Partition Evolution¶

The following document explains about a feature in Iceberg called partition evolution and explains how it allows you to change the way your data is organized (partitioned) without causing issues when you run queries on that data.

You can update the Iceberg table partitioning in an existing table because queries do not refer to partition values directly.

Iceberg makes partitioning simple by implementing hidden partitioning. You need not supply a separate partition filter at query time. The details of partitioning and querying are handled by Iceberg automatically. That is why even when you change the partition spec, your queries do not break.

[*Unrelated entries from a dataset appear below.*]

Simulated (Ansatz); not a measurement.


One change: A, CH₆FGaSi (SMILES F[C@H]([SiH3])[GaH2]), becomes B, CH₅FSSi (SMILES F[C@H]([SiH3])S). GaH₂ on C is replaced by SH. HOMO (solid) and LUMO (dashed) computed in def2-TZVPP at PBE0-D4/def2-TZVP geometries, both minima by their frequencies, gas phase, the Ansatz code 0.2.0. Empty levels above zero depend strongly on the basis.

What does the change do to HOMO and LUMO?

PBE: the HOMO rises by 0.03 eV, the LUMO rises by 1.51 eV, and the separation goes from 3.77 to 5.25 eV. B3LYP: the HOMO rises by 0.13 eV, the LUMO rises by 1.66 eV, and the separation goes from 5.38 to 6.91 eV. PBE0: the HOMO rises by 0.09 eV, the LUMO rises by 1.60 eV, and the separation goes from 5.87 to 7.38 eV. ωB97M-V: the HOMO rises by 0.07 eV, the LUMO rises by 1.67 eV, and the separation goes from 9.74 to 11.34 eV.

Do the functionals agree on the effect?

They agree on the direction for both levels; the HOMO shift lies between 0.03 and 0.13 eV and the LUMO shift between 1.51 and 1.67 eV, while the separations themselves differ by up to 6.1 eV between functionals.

For example, a simple query like this is capable of fetching data from multiple partition spec:

Select * from NY-Taxi where date_col > 2010-10-23 AND date_col < 2013-01-01

You do not need to understand the physical table layout to get accurate query results. Iceberg keeps track of the relationships between a column value and its partition.

Solution approach¶

When you evolve a partition spec, the old data written with an earlier partition key remains unchanged, and its metadata remains unaffected. New data is written using the new partition key in a new layout. Metadata for each of the partition versions is kept separately. When you query, each partition layout’s respective metadata is used to identify the files it needs to access; this is called split-planning.

Implementation details¶

The NY Taxi data is ingested and is partitioned by year. When the new data is appended, the table is updated so that the data is partitioned by day. Both partitioning layouts can co-exist in the same table.

Iceberg uses hidden partitioning, so you don’t need to write queries for a specific partition layout. Instead, you can write queries that select the data you need, and Iceberg automatically scans files containing matching data referring to partition layouts.

Partition evolution is a metadata operation and does not rewrite files.

The following steps demonstrate the partition evolution use case.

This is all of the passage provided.